The landscape for condominium home ownership is undergoing significant changes. Recent reports from Redfin indicate a stark contrast between the national trend of rising condo prices and the reality in Florida (https://fortune.com/2024/02/27/florida-condo-prices-dropping-insurance-hoa/). Condominium sales prices in Jacksonville have seen a nearly 7% decrease year over year, while Miami experienced an almost 3% decline. The culprit behind this trend? Soaring insurance and new legislative changes following the Champlain Towers South collapse.
Hurricane Ian in 2022 further exacerbated the insurance crisis by triggering a surge in flood insurance rates, adding to the financial burden on condo owners. Homeowners insurance in Florida escalating by about 40% year over year in 2023 and a staggering 102% over the past three years. Now, Florida's insurance costs are three times the national average. In addition, in response to Champlain Towers South, the state of Florida now mandates that all condos maintain "adequate reserve for replacements," imposed additional requirements regarding reserves for condominiums, which, while aimed at for long-term safety, has led to immediate rises in monthly condominium dues. The increased insurance and dues can make a debt-to-income ratio untenable for many potential buyers.

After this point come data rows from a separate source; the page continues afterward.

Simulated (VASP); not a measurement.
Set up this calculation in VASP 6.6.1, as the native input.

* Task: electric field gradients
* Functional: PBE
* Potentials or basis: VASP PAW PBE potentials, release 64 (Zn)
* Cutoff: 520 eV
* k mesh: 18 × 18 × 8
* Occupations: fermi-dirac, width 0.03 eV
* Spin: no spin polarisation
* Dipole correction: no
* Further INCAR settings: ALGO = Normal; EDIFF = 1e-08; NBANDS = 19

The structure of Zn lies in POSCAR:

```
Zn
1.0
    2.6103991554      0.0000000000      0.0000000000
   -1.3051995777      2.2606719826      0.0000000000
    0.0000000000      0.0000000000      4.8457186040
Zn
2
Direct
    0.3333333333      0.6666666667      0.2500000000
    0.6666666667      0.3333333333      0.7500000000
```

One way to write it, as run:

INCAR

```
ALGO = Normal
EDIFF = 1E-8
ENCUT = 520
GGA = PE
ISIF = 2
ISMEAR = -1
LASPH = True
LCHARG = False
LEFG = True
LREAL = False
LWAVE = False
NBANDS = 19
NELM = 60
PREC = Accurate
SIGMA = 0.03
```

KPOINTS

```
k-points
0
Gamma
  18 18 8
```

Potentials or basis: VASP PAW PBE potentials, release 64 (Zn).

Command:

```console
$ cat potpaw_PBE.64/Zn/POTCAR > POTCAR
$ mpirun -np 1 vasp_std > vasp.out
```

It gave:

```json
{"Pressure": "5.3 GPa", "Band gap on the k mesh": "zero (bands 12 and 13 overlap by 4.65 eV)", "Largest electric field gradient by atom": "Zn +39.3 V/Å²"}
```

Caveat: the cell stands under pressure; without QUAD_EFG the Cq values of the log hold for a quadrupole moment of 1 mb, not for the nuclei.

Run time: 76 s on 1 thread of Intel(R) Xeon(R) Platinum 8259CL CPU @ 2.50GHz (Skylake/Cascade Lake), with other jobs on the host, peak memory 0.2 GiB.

As such, is this downward trend in demand for condominiums going to continue, or is it just a blip on the radar? What should savvy boards do to ensure their associations are financially viable and attractive to buyers and their lenders? Our attorneys have been monitoring the trends and share the following insights:
"I started representing condominiums in the middle of the recession, so I’ve seen firsthand how detrimental it can be to an association when many owners can no longer afford to live in their condos. Another wrinkle is that potential lenders for buyers will be looking closer at the financial condition of the condominium itself before approving loans. Unless things change, it’s easy to envision the delinquency rate for condominium associations (and townhome associations) rising dramatically in the coming years. Knowing how to utilize liens and foreclosures timely and effectively will be instrumental."
Attorney Don H. Nguyen
“As a condominium association attorney and real estate agent, I have seen firsthand the increased condominium fees affecting potential buyers and owners alike. Buyers are reluctant to purchase a condominium with the uncertainty of assessment amounts and owners are struggling to keep up with the monthly dues. Purchasing a condominium used to be a feasible goal for first time homebuyers, however with the increasing assessments, single-family homes have become more appealing. Increased prices to own along with a weakened market to buy could lead to a lot of financial woes for members and boards alike.”
Attorney Crystal Beloff
"Condominium associations across Florida are facing exceptional financial challenges due to the rise of insurance costs and required funding for structural repairs. However, there may be options for your community to overcome those challenges with proper financial and legal planning. A comprehensive legal review of the association’s governing documents along with proper budgeting can assist with getting the most out of your association. These unique challenges undoubtedly require a level of compassion for unit owners that are ultimately responsible for funding and our firm has guided clients to strike an effective balance between the two.”
Attorney Ryan Fong
Our office recognizes the trends leading to legal challenges facing Florida's condominium market. The potential surge in liens and foreclosures requires a strategic and vigilant approach. By understanding the market forces that affect our industry, addressing financial obligations, and safeguarding the interests of our clients, we aim to proactively represent our clients with precision and expertise.